It’s hard to make values-based leadership decisions when you’re fuzzy on your values.
A series of decisions I needed to make this week drove this principle home yet again, and it reminded me of a crucial leadership question- “Are my values real, or are they aspirational?”
I first wrestled with this question years ago with the help of a leadership coach.
He had challenged a group of us to write down the values we held as most important to our leadership.
I wrote down words like “Hard working”, “Integrity” and “Well Balanced”.
Then he said, “Next to each value, write either AS, for Aspirational, or AC for Actual.” In other words, which values are being lived out today in my leadership, and which are ones I merely aspire to embrace.
I quickly placed an AC for Actual next to such values as “Hard working” and “Integrity”, and placed an AS for Aspirational next to values such as “Well balanced”.
Next, the coach said, “Look at the list of values you have described as Aspirational. If these really matter to you, you need to find a way to change these into Actual values.

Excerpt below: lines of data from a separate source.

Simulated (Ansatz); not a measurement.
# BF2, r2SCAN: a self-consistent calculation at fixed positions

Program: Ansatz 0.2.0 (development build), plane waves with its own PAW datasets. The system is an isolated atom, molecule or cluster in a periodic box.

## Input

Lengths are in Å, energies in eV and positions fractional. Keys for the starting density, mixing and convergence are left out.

I would soon learn that there is no “one size fits all” way to do this. But for me, the key was to follow these three steps:
1. Create a system
Without putting a tangible plan and system in place I learned it’s unlikely you’ll ever change an aspirational value into an actual value. You must institutional new patterns of behavior.
2. Ask for help
I’m not a fan of “accountability partners”, (that’s for another blog post one day) but I am a huge believer in asking for help from someone who has demonstrated a skill I am seeking to develop.
3. Make it measurable
It wasn’t enough for me to say, “I want to be more balanced.” I needed to say, “I want to increase my evenings at home from 2 nights per week to 4 nights per week.”
Try this exercise for yourself, and if you identify aspirational values consider how you might change them into actual values.
Because if you’re fuzzy on your values it really is hard to make values-based decisions.